[net.space] How does Geostar work?

VLSI%DEC-MARLBORO@sri-unix.UUCP (07/31/84)

From:  John Redford <VLSI at DEC-MARLBORO>

Can someone on the net tell us how the Geostar navigation system works?
The accuracies claimed for it are much higher than those for the military
Navstar system (less than 1 meter positioning accuracy versus 30 meters).
However, the Geostar ground units are simpler (they do not need an accurate
time base) and they use fewer satellites (four versus eighteen).  How can
they do so much better with so much less?  Technical answers only please,
not flames about the inferiority of anything done by the government.

John Redford
DEC-Hudson
   --------

dietz%USC-CSE%ECLA@sri-unix.UUCP (08/02/84)

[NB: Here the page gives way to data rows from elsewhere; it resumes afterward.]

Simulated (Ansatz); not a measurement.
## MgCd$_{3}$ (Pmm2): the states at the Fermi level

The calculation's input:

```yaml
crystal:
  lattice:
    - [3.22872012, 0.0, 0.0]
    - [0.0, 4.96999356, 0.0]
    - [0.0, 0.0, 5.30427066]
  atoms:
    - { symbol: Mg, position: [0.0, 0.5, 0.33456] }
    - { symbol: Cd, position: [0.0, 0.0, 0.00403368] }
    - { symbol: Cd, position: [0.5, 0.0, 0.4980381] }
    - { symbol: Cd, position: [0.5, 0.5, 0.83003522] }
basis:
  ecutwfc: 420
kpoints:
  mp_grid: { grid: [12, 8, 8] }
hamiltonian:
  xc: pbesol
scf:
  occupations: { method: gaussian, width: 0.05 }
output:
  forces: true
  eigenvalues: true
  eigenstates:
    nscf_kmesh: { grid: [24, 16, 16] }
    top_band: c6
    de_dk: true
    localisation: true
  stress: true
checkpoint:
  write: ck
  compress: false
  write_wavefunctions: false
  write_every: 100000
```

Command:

Geostar works by triangulation.  A signal addressed to a portable
tranceiver is sent from the central ground station via one of the
satellites.  The ground unit then emits a very short omnidirectional
microwave pulse (with ID information included).  All four satellites
receive this pulse, and transmit it back to the ground station.  Time
delays are used to compute position.  The position is then transmitted
back to the ground unit.

The Geostar ground unit is simply a microwave tranceiver capable of
emitting high power (500 watts, I believe) short duration pulses, along
with some fast control logic to detect when the unit is being polled
and to receive and display position information.  Average power
consumption is low, because the pulses are so short (a microsecond?).

The Navstar system uses passive ground units, since they must operate
in combat conditions where radio silence is critical.  These passive
units must do the triangulation themselves, so they are expensive.

Paul Dietz
dietz%usc-cse@usc-ecl

henry@utzoo.UUCP (Henry Spencer) (08/05/84)

> Can someone on the net tell us how the Geostar navigation system works?
> The accuracies claimed for it are much higher than those for the military
> Navstar system (less than 1 meter positioning accuracy versus 30 meters).
> However, the Geostar ground units are simpler (they do not need an accurate
> time base) and they use fewer satellites (four versus eighteen).  How can
> they do so much better with so much less?  Technical answers only please,
> not flames about the inferiority of anything done by the government.

The two systems are almost duals of each other, in the mathematical sense
of "precise opposites".  Navstar works by having the user terminal ("ground
unit") time the signals from several different satellites, whose positions
are known accurately.  Geostar works by having the satellites and the
central ground computer facility time the signals from the user terminal.

The Geostar system puts most of the smarts, and most of the cost, in the
satellites and the central ground computers.  Navstar has dumb satellites
and no central ground facility, and consequently needs smart user terminals
with accurate clocks.  Geostar's user terminals are basically just digital
radios for talking to the satellites and sending them pulses to be timed.

The greater accuracy of Geostar is mostly a question of being able to
invest more in accuracy when the investment is centralized, I believe.
They may get some benefit from timing one signal at a time instead of
having to broadcast continuous position-reference signals.  And it
probably helps that they use Clarke-orbit ("geostationary") satellites,
whose positions do not change rapidly.

Geostar would probably need a few more satellites for truly global
coverage; the four-satellite requirement is basically for coverage of
the Americas, I think.  And I suspect that Geostar's accuracy is poor
near the poles, where the satellites are nearly on (or actually below!)
the horizon.  Navstar, being a military system, has to think about
these things, hence large numbers of satellites in non-Clarke orbits.